Thomas Patteson’s monograph, based on his 2013 dissertation, brilliantly illuminates this fascinating but little-known chapter of German music history. Readers with special interest in the music of the Weimar Republic or the history of music technology no doubt will be captivated by the details of Patteson’s case studies. He describes the machines and careers of individuals who are often labelled ‘pioneers’ in surveys of electronic music, but whose experimental endeavours rarely have been described in detail in textbooks or scholarly literature.
Patteson’s book positions the ‘instruments for new music’ of its title not within a modernist historical trajectory, but as products of a particular time and place. Never before have the instruments of the 1920s and 1930s been so richly contextualized within a broader view of German intellectual thought. [...] Patteson conveys the status of the instruments within music institutions of the period: contemporary music festivals and radio exhibitions, the Bauhaus, the November Group artists’ organization, and the research departments established in 1928 at the Berlin Academy of Music and the Berlin Institute of Technology. He also situates the new instruments and their reception with respect to the German national politics of the interwar period. [...] As musicologists today seek to de-emphasize and demystify the archetype of the ‘genius’ composer, Patteson’s book presents an approach to music history that is neither composer- nor work-centric.

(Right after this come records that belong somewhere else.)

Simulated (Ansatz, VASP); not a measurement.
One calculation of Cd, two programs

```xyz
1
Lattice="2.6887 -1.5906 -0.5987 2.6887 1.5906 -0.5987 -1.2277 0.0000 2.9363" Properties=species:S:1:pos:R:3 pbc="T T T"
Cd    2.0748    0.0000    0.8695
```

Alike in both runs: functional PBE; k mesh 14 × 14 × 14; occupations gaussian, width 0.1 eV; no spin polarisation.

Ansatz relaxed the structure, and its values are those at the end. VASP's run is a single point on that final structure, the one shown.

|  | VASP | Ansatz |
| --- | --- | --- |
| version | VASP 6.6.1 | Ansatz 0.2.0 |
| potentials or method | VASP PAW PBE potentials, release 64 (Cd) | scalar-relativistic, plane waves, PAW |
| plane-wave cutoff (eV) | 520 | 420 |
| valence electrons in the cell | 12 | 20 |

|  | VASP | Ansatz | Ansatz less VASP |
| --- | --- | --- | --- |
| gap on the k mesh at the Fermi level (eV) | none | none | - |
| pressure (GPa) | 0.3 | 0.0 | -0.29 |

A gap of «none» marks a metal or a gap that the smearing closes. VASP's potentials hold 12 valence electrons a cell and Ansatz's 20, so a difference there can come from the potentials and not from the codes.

Winner of the American Musicological Society’s 2017 Lockwood Award, which recognizes a ‘book of exceptional merit’ published by an early career scholar, Instruments for New Music is an essential book for anyone who studies, writes about, or teaches topics in music technology, modernism, or Weimar culture. Patteson beautifully summarizes concepts in German intellectual history without assuming that his reader has read the relevant texts, and he includes many accessible technical discussions of the music machines and processes he writes about, breaking concepts down for readers and not assuming advanced understanding of the principles of electricity and engineering. Patteson has published the book with Luminos, the University of California Press’s open-access publishing programme for monographs, which no doubt will encourage a wide range of readers to explore this fascinating book.